Gaelynn Lea: Learning How To Stay
The front of Gaelynn Lea’s new album shows a drawing of a little white fishing boat atop a blue sea, anchor chain disappearing into the depths, with a rich orange sky stretching away above. It might as well be painted on a charming handmade proscenium on the stage of a beloved community theater. Learning How to Stay has that kind of feel: winsome, twee and just a bit precious.
Lea has musical chops: she’s a classically trained violinist and she can carry a tune. Learning How to Stay includes a pair of instrumental tunes that focus on her violin playing. “Jim and Judy’s Wedding (Larry Unger),” a sweetly sentimental piece that sounds a little like Pachelbel’s Canon in D. The other is “Metsakukkia,” Lea’s take on a traditional Finnish number that is often played on accordion. Her rendition features violin, of course, and she evokes an old-world sensibility as she plays through dissonant passages and rich melodic figures. Of all the tracks on the album, “Metsakukkia” has the most depth and nuance.
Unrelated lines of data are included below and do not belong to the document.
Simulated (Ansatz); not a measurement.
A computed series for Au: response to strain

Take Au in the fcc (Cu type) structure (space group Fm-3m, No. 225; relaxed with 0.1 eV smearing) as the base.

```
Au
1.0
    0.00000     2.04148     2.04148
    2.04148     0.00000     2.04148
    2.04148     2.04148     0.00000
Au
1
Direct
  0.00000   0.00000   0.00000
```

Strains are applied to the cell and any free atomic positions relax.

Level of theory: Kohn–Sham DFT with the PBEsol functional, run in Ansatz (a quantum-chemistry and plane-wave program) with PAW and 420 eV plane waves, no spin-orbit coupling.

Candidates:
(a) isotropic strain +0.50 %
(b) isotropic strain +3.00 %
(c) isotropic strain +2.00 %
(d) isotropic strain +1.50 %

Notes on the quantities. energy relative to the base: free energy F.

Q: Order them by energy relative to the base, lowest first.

For all her musical ability, there’s a stylized recital-music aesthetic to many of the songs on Learning How to Stay: Lea has a knack for pairing sing-songy melodies with wide-eyed lyrics steeped in self-actualization. She seeks throughout the album to be her best self, and she wants to help you do the same. Lea sings with wistful idealism on opener “Bound by a Thread,” gauzy layers of violin blending with her voice. A bounding mix of electric guitar, piano and drums carries “Dark to Light and Dark Again,” and Lea sings about how people can be so much more than they first appear to be, her vocals augmented here and there by a cutesy drum fill or a folksy guitar solo-harmonica breakdown. Wandering in the forest becomes a metaphor for self-discovery on “Lost in the Woods” as Lea issues exhortations over relentlessly upbeat piano comping. “Forgive yourself, but don’t give yourself away,” she advises on one of too many lyrical tropes that sound like something you’d see on a PowerPoint slide accompanying a motivational speaker.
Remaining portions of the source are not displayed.